This flies directly in the face of claims made by the three key leaders of the 'Coalition Of The Willing' - President Bush, UK Prime Minister Tony Blair and Australian Prime Minister John Howard - that the 'War On Terror', with Iraq as the "central front" would make the West, and the world in general, safer from terrorism.

Meanwhile, the withering attacks by high-ranking US veterans of the 'War On Iraq' continue in the United States today.

Retired Army General, John R. S. Batiste, has revealed he quit the Army after 31 years of service because of Rumsfeld's incompetence, and the strategic, humanitarian disaster which was Rumsfeld's 'War On Iraq' :

"Donald Rumsfeld is not a competent wartime leader," Batiste said. "He knows everything, except 'how to win.' He surrounds himself with like-minded and compliant subordinates who do not grasp the importance of the principles of war, the complexities of Iraq, or the human dimension of warfare.

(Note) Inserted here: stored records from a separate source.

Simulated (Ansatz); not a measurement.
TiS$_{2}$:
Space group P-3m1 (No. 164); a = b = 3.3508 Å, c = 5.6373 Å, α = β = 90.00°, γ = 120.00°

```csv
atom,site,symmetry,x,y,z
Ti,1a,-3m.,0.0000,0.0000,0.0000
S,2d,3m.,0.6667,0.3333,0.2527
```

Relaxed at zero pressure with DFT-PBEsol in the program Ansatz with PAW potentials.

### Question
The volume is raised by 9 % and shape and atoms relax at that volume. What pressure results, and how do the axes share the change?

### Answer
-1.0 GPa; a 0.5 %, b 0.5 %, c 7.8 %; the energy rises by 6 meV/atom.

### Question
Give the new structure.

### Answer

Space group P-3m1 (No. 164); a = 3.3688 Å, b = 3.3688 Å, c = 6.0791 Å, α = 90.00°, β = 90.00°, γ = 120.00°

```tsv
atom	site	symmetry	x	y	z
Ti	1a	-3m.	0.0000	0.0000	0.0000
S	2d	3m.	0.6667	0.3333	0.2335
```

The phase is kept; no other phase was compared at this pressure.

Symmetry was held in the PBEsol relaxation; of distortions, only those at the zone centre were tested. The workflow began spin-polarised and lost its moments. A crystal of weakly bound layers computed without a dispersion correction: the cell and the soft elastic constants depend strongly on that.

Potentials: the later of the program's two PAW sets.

"Secretary Rumsfeld ignored 12 years of U.S. Central Command deliberate planning and strategy, dismissed honest dissent, and browbeat subordinates to build 'his plan,' which did not address the hard work to crush the insurgency, secure a post-Saddam Iraq, build the peace, and set Iraq up for self-reliance."

From the New York Times lead editorial :

In the real Iraq, armed Shiite and Kurdish parties have divided up the eastern two-thirds of the country, leaving Sunni insurgents and American marines to fight over the rest.

The civilian death toll is now running at roughly 100 a day, with many of the victims gruesomely tortured with power tools or acid. Over the summer, more Iraqi civilians died violent deaths each month than the number of Americans lost to terrorism on Sept. 11.

Iraq is today a broken, war-torn country. Outside the relatively stable Kurdish northeast, virtually every family — Sunni or Shiite, rich or poor, powerful or powerless — must cope with fear and physical insecurity on an almost daily basis.

Growing violence, not growing democracy, is the dominant feature of Iraqi life. Every Iraqi knows this. Americans need to know it too.

Beyond the futility of simply staying the course lies the impossibility of keeping the bulk of American ground forces stationed in Iraq indefinitely. They have already been there for 42 months, longer than it took the United States to defeat Hitler.

'Civil War' is now breaking out in the Iraqi countryside, as what has been termed "The Taliban Republic" increases in popularity, and power :
Sunni insurgents have largely taken control of the province of Diyala, where local leaders believe the insurgents are close to establishing a "Taliban republic".

Officials in the strategically important province - composed of a mixture of Sunnis and Shias with a Kurdish minority - have no doubt about what is happening. Lt-Col Ahmed Ahmed Nuri Hassan, a weary-looking commander of the federal police, says: "Now there is an ethnic civil war and it is getting worse every day."

At the moment, the Sunni seem to be winning.

The UN said last week that 5,106 civilians were killed in Baghdad in July and August and 1,493 in the provinces outside it.